|Today, Senate Banking marked up and reported out S.2155, the Economic Growth, Regulatory Relief, and Consumer Protection Act. The bill sailed through Committee. Final vote: 16 ayes and 7 nays. Democratic cosponsors refused to vote for amendments offered by opposing Democratic colleagues, and Republicans did likewise, per prior agreement.
The divisions of opinion on display at the markup were unusual for several reasons. First, the divide did not fall along party lines. Second, it was the first time a caucus has appeared divided on a big ticket item during this Congress. And this division appeared in the context of broadest set of proposed revisions to Dodd-Frank ever to make it so far legislatively.
S. 2155 — How We Got Here
S. 2155 has been months in the making. Senate Banking started out by soliciting letters from various stakeholders earlier this year for such legislation. Crapo and Brown were aiming at improving economic growth for the interests of bankers, consumers, investors, workers, retirees, and industry.
After negotiations between the Chair and Ranking Member broke down, moderate Democrats reached out to Sen. Crapo on Oct. 9 in search of a deal to address supervisory regulatory relief for credit unions and community banks — a broadly-supported goal. The bill, debated today and now headed to the Senate floor, is a product mainly of those solicitations and bipartisan negotiation.
The nine original cosponsors were:
- Joe Donnelly (D-Indiana)
- Heidi Heitkamp (D-North Dakota)
- Jon Tester (D-Montana)
- Mark Warner (D-Virginia)
- Tim Kaine (D-Virginia)
- Joe Manchin (D-West Virginia)
- Claire McCaskill (D-Missouri)
- Gary Peters (D-Michigan)
- Angus King (I-Maine)
Soon afterward, Sen. Bennet signed on, making ten. The bipartisan agreement was announced on Nov. 13, with the legislative text released four days later. (Just last night, Delaware Senators Carper and Coons also signed onto the bill as cosponsors.)
Nomenklature: Which Banks Are Risky?
The regulatory world has been moving away from a capital-based to a risk-based metric for applying regulatory approaches to the most systemically significant financial institutions. But for now, consolidated assets is the main proxy for risk.
Conventionally, we refer to:
- Regional banks — those holding between $50 billion and $250 billion in consolidated assets, and
- mid-size banks, which hold between $10 billion and $50 billion in consolidated assets.
These are not the terms that regulators and lawmakers both use to classify banks to determine the appropriate regulatory approach to apply. Regulatory approaches do not simply reflect the classifications “regional” banks and “mid-sized,” which are typically not identified here (Source: Davis, Polk).

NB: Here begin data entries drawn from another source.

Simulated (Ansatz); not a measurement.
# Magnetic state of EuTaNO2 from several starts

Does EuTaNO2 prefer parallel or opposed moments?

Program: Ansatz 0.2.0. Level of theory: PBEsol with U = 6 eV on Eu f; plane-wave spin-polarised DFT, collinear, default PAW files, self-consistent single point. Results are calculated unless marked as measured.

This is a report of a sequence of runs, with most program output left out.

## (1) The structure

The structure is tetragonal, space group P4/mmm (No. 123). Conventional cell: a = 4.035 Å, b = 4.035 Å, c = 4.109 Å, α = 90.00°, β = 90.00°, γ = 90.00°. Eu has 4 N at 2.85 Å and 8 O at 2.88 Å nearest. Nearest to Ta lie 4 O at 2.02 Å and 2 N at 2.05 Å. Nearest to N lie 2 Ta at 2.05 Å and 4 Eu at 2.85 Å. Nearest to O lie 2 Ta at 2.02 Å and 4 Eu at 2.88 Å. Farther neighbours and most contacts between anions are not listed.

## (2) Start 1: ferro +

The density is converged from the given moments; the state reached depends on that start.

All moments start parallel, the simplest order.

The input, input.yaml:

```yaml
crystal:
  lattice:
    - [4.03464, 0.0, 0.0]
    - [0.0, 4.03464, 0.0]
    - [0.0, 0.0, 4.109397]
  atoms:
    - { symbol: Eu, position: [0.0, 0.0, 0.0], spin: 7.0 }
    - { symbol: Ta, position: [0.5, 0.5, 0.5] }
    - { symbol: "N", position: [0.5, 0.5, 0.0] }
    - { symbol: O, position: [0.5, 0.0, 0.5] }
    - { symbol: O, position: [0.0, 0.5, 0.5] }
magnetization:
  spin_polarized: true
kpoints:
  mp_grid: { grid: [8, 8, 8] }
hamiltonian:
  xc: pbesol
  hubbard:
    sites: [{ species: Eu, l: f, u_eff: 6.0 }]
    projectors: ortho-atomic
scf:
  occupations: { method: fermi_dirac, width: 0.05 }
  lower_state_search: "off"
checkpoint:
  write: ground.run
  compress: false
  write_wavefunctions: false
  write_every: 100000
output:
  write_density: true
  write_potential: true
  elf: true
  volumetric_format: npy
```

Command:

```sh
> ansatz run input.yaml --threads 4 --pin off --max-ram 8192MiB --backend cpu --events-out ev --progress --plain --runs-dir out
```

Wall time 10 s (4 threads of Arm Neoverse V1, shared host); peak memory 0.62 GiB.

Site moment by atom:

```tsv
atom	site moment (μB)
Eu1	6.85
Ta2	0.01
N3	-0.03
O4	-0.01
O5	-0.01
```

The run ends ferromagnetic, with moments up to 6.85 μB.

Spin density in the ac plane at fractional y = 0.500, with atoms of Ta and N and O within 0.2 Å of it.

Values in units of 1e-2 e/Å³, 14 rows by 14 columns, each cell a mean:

Sen. Crapo took a moment to promote his bipartisan deal. Ranking Member Brown decried the lack of support for workers, students, and home-related borrowers. All seven non-sponsoring Democrats expressed opposition to the measure. Among the themes addressed in statements of cosponsoring members and supportive Republicans were:
- Stress Tests — The assertion was made by a couple cosponsoring Democrats that S. 2155 does not change capital requirements or stress testing for large banks. The markup made clear that the latter changes:
- All Dodd-Frank Act Stress Tests (DFAST) by eliminating the “adverse” scenario in DFA 165.
- The number of stress tests would reduce, as they would occur on a “periodic” basis.
- Whether or not these tests are significant is another, debatable matter.
- Jerome Powell, at his nomination to succeed Janet Yellen as Fed Chair, said repeatedly, if occasionally inaudibly, that DFA has systemic risk rules which are pillars and others subject to tailoring. He consistently identified the stress tests as DFA pillars.
Favorable Reviews for S 2155?
Sen Donnelly quoted DFA author Barney Frank as saying the legislation was “reasonable and balanced.” While Frank believes much of the legislation to be good, he wrote last week that lifting the $50 billion asset threshold to $250 billion is a “major mistake,” preferring a threshold of $100 billion or $125 billion. Last week, Sen. Tester asked Powell if the bill would substantially increase risk. Powell’s “no” response does not indicate he believes the measure should be adopted as introduced. Neither Frank nor Powell has endorsed S. 2155 or its systemic risk title.
Section 401 Under the Gun
Unsurprisingly, the biggest issue for most non-sponsoring Democrats was Section 401. Sen. Brown led the charge for the dissenters, introducing an ultimately doomed amendment — they all were —aimed at undoing the proposed changes to stress testing. Sen. Warren offered an amendment that would strike Section 401 entirely on the grounds that the provision makes the financial sector significantly more dangerous.
S. 2155 was reported favorably out of committee, unamended, 16-7. Now the bill heads to the Senate floor where it is likely to be buried until January or February. Meanwhile, the bill could have a rendezvous with destiny with Jeb Hensarling’s CHOICE Act, adopted by the House in June.
Once the bill reemerges on the Senate floor, it has at least 64 votes in support, as of now at least. This means that S. 2155 is all but certain to be filibuster-proof on the floor. It is unlikely that any floor amendments not supported by Crapo and the cosponsoring Democrats would be adopted.